Horses for courses etc (and I particularly appreciate that for many children, their parent's presence is a stimulus which stops them from sleeping.)
However. I still stay with DS (4yo) while he goes to sleep most nights. He's at nursery almost 10 hours a day without me, it's an important bit of reconnecting time for us. After a story (which is way quicker than some on here! 10 mins max and often less. Not sure how long that will be when he's reading 'older' books?) it's about another 10 mins and often less. At about 7.30pm, so loads of evening left for me after.
I don't think I have made him 'reliant' on me by doing this: when he's slept over at my mum's, she lies with him and he settles with no issue in a similar amount of time. (This was also true when bf was a part of the bedtime at home, which was about when he turned 4.)
If he messes about, I leave him as I'm not going to stay with him while he does that. He's briefly upset by this when it happens (rarely) but he does still stay in bed and go to sleep alone no problem.
And some evenings (also quite rare) he'll happily ask me to leave and then go to sleep alone, on his own initiation. That sounds an awful lot like he's learning (learned) to self-settle, without me pushing him to.

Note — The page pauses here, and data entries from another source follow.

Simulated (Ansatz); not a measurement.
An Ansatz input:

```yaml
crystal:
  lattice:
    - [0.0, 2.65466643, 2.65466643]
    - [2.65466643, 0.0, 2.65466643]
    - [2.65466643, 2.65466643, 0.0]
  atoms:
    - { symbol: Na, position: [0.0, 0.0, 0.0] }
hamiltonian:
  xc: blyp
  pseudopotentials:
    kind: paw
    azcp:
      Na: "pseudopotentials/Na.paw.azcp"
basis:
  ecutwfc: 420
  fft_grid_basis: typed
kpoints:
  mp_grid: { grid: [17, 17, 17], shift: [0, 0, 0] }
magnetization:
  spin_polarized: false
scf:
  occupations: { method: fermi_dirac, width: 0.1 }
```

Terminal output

I don't think this is the One True Way of bedtime, but I never like the 'rod for your own back' argument. I bf him to sleep til he was 2, because that was fine for us both, and when it was a problem for me I stopped it without issue. No rod. I bf him as part of bedtime until he stopped it himself just short of 4 - no rod. I lie with him while he goes to sleep at 4, but if I've left because I'm cross/busy he can manage, and sometimes he asks me to go - no rod.
You don't have to treat a baby as you would a 10yo. Children do understand change - sometimes they even initiate it.
I think I'm just lucky that he doesn't even think of getting out of bed after bedtime, though. I'm sympathetic when I see 'look how my child has trashed her room after bedtime' posts on fb cos I wouldn't know how to fix it immediately.